Everyone’s heard about how Baby Boomer business owners will be retiring, and the wave of business successions/exits that will occur as a result of those retirements. But there’s a problem that almost no one is discussing. Our research clearly shows that there aren’t enough buyers for all those businesses. Here’s why and what you can do about it.
The SBA reports that there are roughly 6,000,000 small employers in the U.S. Of those 6 million businesses, approximately 3,600,000 are owned by people over 50 years old (Baby Boomers) and about 2,400,000 are owned by people 30-50 years old (GenX). Based on the US Census population statistics, this means about 4.5% of Boomers own a business and about 3.0% of GenX’ers own a business. Even if the inclination for GenX’ers to own a business (3.0%) rises to that of Boomers (4.5%), it means that there is going to be a significant lack of demand for all those Baby Boomer businesses coming on the market. It means that 2/3 of all Boomer businesses won’t find a buyer!
If a company can’t find a buyer and it isn’t attractive as a candidate for acquisition/merger, its only options are to facilitate some kind of internal sale (successor or ESOP) or sell off its assets. Given that finding any kind of external buyer will become increasingly difficult and companies looking for an acquisition will have the luxury of becoming increasingly selective, M&A professionals will need to change the way they conduct business if they want to leverage this wave.
Over the next 5-10 years there will be a significant uptick in the number of M&A opportunities. However, in light of the coming glut of businesses on the market, the percentage of deals that close will drop dramatically. The problem (as stated above) is that there won’t be a corresponding uptick in interested buyers.
At first, the surge in new opportunities will seem like a windfall. After all, a doubling or tripling of deals in your portfolio normally would lead to a doubling or tripling of profits. But the truth is that, for the most part, it will simply lead to a doubling or tripling of expenses with only a marginal increase in the bottom line. It will amount to a whole lot of extra work with little or no return.
Here’s what M&A professionals can do to successfully ride the wave…

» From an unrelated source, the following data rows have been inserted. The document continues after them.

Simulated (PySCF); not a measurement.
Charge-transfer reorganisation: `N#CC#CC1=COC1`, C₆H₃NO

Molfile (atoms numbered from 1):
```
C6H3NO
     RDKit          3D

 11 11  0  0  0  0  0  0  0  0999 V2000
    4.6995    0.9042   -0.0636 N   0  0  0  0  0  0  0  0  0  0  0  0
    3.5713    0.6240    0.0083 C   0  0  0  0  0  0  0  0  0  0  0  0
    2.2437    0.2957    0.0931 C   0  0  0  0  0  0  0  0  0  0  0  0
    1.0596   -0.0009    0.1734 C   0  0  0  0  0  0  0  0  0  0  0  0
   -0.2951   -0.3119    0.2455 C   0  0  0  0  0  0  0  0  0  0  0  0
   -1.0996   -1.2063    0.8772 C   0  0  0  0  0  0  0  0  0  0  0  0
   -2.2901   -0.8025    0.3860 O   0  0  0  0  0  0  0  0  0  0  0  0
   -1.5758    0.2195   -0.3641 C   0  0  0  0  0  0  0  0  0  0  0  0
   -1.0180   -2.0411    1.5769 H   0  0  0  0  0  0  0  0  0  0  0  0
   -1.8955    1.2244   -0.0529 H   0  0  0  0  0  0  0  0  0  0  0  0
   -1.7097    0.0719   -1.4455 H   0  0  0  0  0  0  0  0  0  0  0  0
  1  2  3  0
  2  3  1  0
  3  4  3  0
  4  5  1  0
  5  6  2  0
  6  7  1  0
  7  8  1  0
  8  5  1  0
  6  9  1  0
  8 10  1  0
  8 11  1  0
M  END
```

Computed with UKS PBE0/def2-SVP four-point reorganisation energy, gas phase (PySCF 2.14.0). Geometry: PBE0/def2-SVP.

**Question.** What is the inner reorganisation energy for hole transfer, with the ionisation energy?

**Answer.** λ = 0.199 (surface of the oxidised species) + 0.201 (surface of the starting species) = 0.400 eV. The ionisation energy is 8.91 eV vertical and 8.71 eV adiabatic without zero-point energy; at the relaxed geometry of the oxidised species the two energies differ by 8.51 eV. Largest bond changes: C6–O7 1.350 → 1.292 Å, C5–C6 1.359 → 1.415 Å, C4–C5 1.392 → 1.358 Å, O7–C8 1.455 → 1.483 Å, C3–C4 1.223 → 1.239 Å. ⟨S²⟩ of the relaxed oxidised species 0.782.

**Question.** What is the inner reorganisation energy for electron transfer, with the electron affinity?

When the market is robust, and supply and demand are balanced, M&A firms can afford to be transactional. If you throw enough deals into the mix you will find your share of buyers. But as the pace of businesses coming onto the market accelerates, that strategy will fail. Only deals for the strongest, most profitable companies will close. Therefore, for M&A firms to thrive in the coming market, they will have to take a more active role in helping acquisition candidates become more attractive.
Relational vs. Transactional
As an M&A professional, you know better than most what factors make a business an attractive target for a deal. Therefore, the key to closing a higher % of deals is to work with companies to make them as attractive as possible, rather than turning them away. It’s not that you need to become a management consultant, but rather, you need to assume the role of “quarterback”, pointing out their shortcomings and directing them to a variety of experts who can help them address the issues, drive up value, and increase the likelihood of closing a deal.
The key to success is to shift from simply being a broker of businesses to an M&A advisor, positioned to help them succeed in closing a deal – even if it ends up being a year down the road. Develop a stable of expert resources you can refer them to. It’s not that every company will magically become a good candidate, but enough will become good deals to have a significant impact on your success. By building and maintaining a relationship with these companies, they will become attractive acquisition targets and you will close more deals.
Here are some examples to consider:
WEAK EBITDA
A company has flat or below average earnings. Refer them to a qualified Business Consultant or business-minded CPA who can help them boost profitability.
WEAK BENCH STRENGTH
A company has a weak leadership team. Refer them to an Executive Coach who can help them assess and develop their bench strength.
CUSTOMER CONCENTRATION
A company is dependent on a few large customers. Refer them to a Sales Consultant who can help them secure a broader customer base.
PRODUCT CONCENTRATION
A company has too few products/services. Refer them to a Strategic Planning Consultant who can help them identify new, profitable lines of business.
MARKET CONCENTRATION
A company is in too few markets. Refer them to a Marketing Consultant who can help them break into new markets.